Ready to File for Divorce? Now what?


Every divorce is different in that there are many different scenarios. Some include children, community property, separate property and some can be a lot more complicated than others. Whether you have been married for one year with no children or twenty years with five children, there are a few divorce strategies that you should consider.

  1. Don’t leave the home. Don’t leave the home unless you have conferred with your attorney. Are you are absolutely sure that this is what you want to do? Many times, at the beginning of a divorce, the Court will order that things stay status quo, meaning they stay the same as much as possible, and even more so when children are involved. If a spouse leaves the home with the children, the children will likely be disrupted, and this can cause more damage to their daily life.
  2. Moving with the children. Do your best to not let your spouse move with the children, especially to another city or state. If you have knowledge that your spouse is planning to move with the children or withdrawing them from their current school, consult with an attorney immediately. Your attorney can file for the divorce, which will more than likely include a Standing Order issued by the county of filing, enjoining your spouse from leaving the county you reside in with the children until further ordered by the court. Once the spouse leaves with the children, it will be more difficult to get a judge to order them to move back, especially if you wait until your spouse has established an alternate home, job and a new school for the children where they have relocated to. The Court will likely not want to disrupt the children again by forcing the spouse to move back.

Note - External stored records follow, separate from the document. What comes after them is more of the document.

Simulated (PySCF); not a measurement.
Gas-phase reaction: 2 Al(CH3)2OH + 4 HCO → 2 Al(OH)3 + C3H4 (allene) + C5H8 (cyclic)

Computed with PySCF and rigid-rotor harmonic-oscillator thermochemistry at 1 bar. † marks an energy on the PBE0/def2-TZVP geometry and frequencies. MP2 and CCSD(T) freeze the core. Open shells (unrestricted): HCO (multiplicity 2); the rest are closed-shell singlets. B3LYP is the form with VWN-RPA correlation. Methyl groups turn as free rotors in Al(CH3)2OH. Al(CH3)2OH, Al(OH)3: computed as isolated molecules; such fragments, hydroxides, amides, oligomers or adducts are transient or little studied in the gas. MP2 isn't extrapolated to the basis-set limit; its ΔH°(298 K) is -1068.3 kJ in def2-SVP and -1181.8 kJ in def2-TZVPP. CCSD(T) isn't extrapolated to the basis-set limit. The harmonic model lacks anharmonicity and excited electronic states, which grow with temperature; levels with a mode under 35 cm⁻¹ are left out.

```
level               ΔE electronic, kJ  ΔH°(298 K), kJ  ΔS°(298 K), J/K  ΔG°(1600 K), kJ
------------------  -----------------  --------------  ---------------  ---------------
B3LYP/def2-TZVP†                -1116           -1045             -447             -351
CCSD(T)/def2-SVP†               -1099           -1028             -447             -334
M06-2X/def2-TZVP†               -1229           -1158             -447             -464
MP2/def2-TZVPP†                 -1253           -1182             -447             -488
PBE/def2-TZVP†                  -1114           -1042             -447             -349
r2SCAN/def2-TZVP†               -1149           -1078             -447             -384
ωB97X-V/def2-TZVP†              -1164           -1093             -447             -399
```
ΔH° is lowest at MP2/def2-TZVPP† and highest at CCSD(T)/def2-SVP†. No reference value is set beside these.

  3. Do I need temporary orders? The first thing to determine when filing a divorce, is does a party need a temporary order hearing or not. In the State of Texas, you cannot obtain a legal divorce until a period of 60 days from the date of filing has passed. If there are issues that you and your spouse are not able to resolve while the divorce is pending, then you will likely need temporary orders. The issues can be the exclusive use of a house, car, vacation property, the custody of the children, periods of possession and access and the need for temporary support or payment of the community debts. Your attorney will be able to advise you on the need for temporary orders based upon the issues in your case.
  4. But we have been separated and it is only in my name. One of the most common misrepresentations that we see in divorces is that parties believe that since they are separated or since the property is only in their name, they are no longer acquiring community property and are solely entitled to keep that property. In the State of Texas, you are considered legally married until the day your divorce is granted. So, everything you acquire and all funds placed in any accounts are still community property and are subject to an equal division. Of course, the parties can agree to divide their property with the values on a certain date, but if the parties do not agree, then the decision will be up the Court. This is one of the reasons you should not make any big purchases, such as a new house or car if you are about to go through a divorce. If you are forced to make a purchase and if it is something you desire to keep after the divorce, you should consider making less of a down payment because by doing so you are only creating a bigger interest in the community estate. If you are married, it does not matter whose name is on the house or car, it is still 100% community property until the date of the divorce.
  5. Debt Payoff. While we all want to pay off debt as soon as possible, make sure you confer with your attorney before you do so. It may not be a smart move to pay off that $20,000.00 credit card with your 100% of your income, when the Court would have ordered your spouse to pay at least half. Provide your attorney with a monthly budget and Inventory Appraisement of the community estate and confer with your attorney before paying anything other than the minimum monthly payment.
  6. Payment of your attorney’s fees. Remember that the payment of your attorney’s fees could be construed as a community debt. It may be best to use either a credit card or funds from a community account to retain an attorney. In the event that you don’t have funds to retain an attorney, but your spouse does and you do not have access to the funds, you can have an attorney request that the Court order that your spouse pay for interim attorney’s fees. Keep in mind that you will likely have to first pay the attorney to get you to a temporary order hearing to request attorney’s fees. Remember that there is no guarantee that you will receive an award of interim attorney’s fees from the court.
  7. When it doubt, check with your attorney first. It is best to confer with your attorney before making any financial moves or doing anything that can influence your divorce. Always be honest and as forthcoming as possible.